Meringue is beautiful and delicious. It’s also somewhat mysterious in how it’s made. We’re sharing tips on how to make pillowy meringue, along with a step-by-step recipe to make fluffy meringue for a pie or adorable cookies. Once you get the hang of it, it’s is very easy to make. Family and friends will be impressed by your baking skills.
What Is Meringue
There are several types of meringue and each is prepared slightly differently – French (or basic), Swiss, and Italian. French is the most common to home cooks and is made by whipping together egg whites until they form soft peaks. Then, a touch of cream of tartar is whipped in and granulated sugar is slowly added. Cream of tartar is essential to meringue because it is acidic and helps to stabilize the egg whites to produce a pillowy meringue.
Tips to Making Meringue
- Use clean tools and preferably glass or metal. Plastic can often hold onto oils.
- Any fats/oil on the bowl or tools can cause the meringue to be weak and not whip to stiff peaks.
- Make sure all tools, such as bowls, mixing beaters, measuring spoons, measuring cups, etc, are clean.
- A trick is to wash the tools in warm soapy water with a little white vinegar. The vinegar will cut the oils.
- Eggs must be at room temperature. Either leave them out for several hours or, separate the cold eggs and let the egg whites sit out for 30 minutes to warm up.
- Egg whites need to be separated with care. Use an egg separator or carefully pass the egg yolk back and forth between the two eggshells until all the egg whites are separated.
- Check that no egg yolks or eggshells are in the egg white bowl. Any yolks will prevent the meringue from working.
Steps To Making Meringue
- Over a bowl, begin carefully separating the egg whites and yolks. This should be a different bowl than what the meringue will be prepared in.
- After the egg whites are separated, make sure it is free from any egg yolk or small shells. Then, add the egg whites to a glass or metal mixing bowl.

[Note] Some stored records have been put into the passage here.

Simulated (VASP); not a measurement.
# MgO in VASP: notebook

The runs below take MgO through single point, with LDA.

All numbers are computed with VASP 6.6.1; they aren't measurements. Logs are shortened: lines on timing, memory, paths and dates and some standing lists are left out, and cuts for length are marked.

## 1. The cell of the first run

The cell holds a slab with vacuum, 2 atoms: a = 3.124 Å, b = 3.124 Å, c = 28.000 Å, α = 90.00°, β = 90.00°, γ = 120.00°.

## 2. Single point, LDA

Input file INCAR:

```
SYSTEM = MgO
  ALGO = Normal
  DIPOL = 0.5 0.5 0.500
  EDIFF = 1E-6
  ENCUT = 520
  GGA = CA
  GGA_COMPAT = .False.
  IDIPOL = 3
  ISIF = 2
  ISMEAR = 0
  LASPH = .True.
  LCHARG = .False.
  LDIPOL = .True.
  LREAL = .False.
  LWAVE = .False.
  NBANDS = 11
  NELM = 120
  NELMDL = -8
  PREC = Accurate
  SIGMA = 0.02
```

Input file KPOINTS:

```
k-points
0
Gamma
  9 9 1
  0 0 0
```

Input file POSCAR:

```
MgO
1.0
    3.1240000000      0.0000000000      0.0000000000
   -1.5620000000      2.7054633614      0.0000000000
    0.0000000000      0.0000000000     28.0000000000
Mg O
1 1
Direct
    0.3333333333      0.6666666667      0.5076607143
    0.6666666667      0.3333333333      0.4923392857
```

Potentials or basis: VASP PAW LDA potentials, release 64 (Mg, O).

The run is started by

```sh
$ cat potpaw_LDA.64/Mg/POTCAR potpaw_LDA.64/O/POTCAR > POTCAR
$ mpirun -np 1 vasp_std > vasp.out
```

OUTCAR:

- With a stand mixer or hand mixer, on medium speed, beat the egg whites until just bubbly.
- Add the cream of tartar and any flavoring (like extracts) or coloring. Mix on medium-high speed.
- Continue mixing until soft peaks form. When soft peaks form, slowly add granulated sugar.
- Gradually add sugar; mix on medium-high speed between additions.
- Once all the sugar has been mixed in, mix on medium-high speed until it is shiny and stiff peaks have formed.
- Check after mixing for 2-4 minutes for a pie topping and 3-5 minutes for meringue cookies (time differs due to the amount of sugar and type of mixer). If it’s ready, the meringue will hold its shape when the beaters are lifted (for example, a stiff curl will form or there are stiff deep peaks). If it’s not quite ready, mix for another minute and check again. Do not over-beat or the egg whites will start to break down and fluid will appear under the meringue.
At this point, depending on the recipe, the meringue is ready to top a pie or be piped into cookies. The more sugar the recipe calls for the shinier the meringue will be and the longer it will take for the sugar to dissolve. Also, with our meringue cookies, there is a bit more sugar so it has a silkier sheen than meringue for a pie topping.
Meringue Pie Topping
- 4 egg whites, room temperature
- 1/4 tsp cream of tartar
- 1/3 granulated sugar
1. Spread the meringue onto the hot pie filling and completely seal the crust. This prevents shrinking and from liquid forming under the meringue.
2. Bake at 350 for 15 minutes.
3. The top should have a nice toasted brown color. Let cool completely on a wire rack.
Click here to save Meringue Pie Topping Recipe.
Meringue Cookies
- 4 egg whites, room temperature
- 1/4 tsp cream of tartar
- 1 tsp clear vanilla
- 1 cup granulated sugar
- 10-15 drops food coloring, optional
1. To make cookies, pipe the meringue 1-inch apart onto a parchment-lined baking sheet. Add a little meringue to the corners of the paper. This will help the parchment stay put while baking. You should get about 20 cookies per baking sheet.
2. Bake at 225 degrees for 45 minutes. Turn off the oven. Let cookies sit in the oven for another 45 minutes to continue to slowly bake and cool. If the cookies are a bigger size than pictured, they may need to sit and cool in the oven longer.
3. After 45 minutes, remove cookies from the oven to cool completely on the pan. When they are cool, store them in an air-tight container.